Digital Media Subscriptions Can Be A Route To Foment Trouble, Says Jammu And Kashmir Probe Agency

The State Investigation Agency (SIA) has warned that the subscription model adopted by digital media platforms can be exploited by "unscrupulous elements" to finance and foment trouble in Jammu and Kashmir, an Indian Express report says.
This was revealed in a chargesheet filed by the SIA in a National Investigation Agency (NIA) court in Jammu.
On 16 March, the court charged journalist Peerzada Fahad Shah and Kashmir University scholar Abdul Aala Fazili, who were arrested earlier, for an alleged seditious article.
The article was authored by Fazili and published by Shah's digital magazine, The Kashmir Walla, back in 2011.
According to the chargesheet filed in October 2020, the digital magazine operated on a subscription basis where readers paid a fee.

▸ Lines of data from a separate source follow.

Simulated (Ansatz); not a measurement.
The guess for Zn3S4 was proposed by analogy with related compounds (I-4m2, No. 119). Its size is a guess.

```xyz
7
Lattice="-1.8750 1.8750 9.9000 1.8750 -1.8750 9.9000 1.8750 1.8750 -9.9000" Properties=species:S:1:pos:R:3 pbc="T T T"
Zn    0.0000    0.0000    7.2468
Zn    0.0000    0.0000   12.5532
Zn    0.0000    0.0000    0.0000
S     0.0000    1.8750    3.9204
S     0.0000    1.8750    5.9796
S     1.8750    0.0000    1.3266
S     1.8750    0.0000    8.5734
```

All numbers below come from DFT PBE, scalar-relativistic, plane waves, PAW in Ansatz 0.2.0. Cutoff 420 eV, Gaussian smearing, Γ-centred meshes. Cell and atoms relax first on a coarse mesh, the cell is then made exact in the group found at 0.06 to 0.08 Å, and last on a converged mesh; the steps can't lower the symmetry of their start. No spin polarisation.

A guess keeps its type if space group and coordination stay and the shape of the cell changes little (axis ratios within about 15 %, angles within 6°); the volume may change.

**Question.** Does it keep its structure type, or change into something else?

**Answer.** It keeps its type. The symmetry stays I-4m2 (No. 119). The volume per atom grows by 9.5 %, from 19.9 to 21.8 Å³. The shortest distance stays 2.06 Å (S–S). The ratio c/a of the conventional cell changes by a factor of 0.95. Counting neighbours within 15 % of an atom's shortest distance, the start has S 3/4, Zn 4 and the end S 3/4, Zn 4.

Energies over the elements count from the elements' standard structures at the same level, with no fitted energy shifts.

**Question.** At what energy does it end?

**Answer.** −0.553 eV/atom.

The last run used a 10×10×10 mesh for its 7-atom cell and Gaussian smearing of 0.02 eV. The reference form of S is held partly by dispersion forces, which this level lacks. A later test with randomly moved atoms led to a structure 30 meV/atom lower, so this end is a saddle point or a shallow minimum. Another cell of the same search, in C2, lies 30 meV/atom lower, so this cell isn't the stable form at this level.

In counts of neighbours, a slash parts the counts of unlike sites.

“Unscrupulous elements can utilise this route to fund an entity to foment trouble in a region and carry out propaganda in its own interest,” it stated, adding that “this part is under investigation."
The SIA claimed that Shah received a total of Rs 9,559,163 in three bank accounts, with one of them purportedly receiving foreign funding of Rs 1,059,163 from Reporters Without Borders, an international non-profit organisation in 2020-21.
The chargesheet claimed that the money was sent in three instalments, and the account did not qualify for overseas donations as it was not registered under the Foreign Contribution (Regulation) Act (FCRA).
Reportedly, an account received Rs 58 lakh, of which Rs 30 lakh is foreign contribution via subscription payment, said to be suspicious, the chargesheet noted.
According to the SIA, they were given a printout of an article titled 'The shackles of slavery will break' by a reliable source on 4 April 2022. However, the SIA was unable to find the article on The Kashmir Walla website as it had been removed secretly by the digital portal. The SIA believed this was done as part of an effort to destroy evidence.
A preservation request was made on 11 April 2022 to the domain provider. The article, which had disappeared from the website, reappeared. The article was downloaded by a technical expert in the presence of the Executive Magistrate Ist Class on 12 April, proving that the article was available on the internet.
The chargesheet alleges that Fazili, who was a beneficiary of a monthly stipend from the Indian government, went against the government and participated in a conspiracy to undermine it despite being sponsored by the government.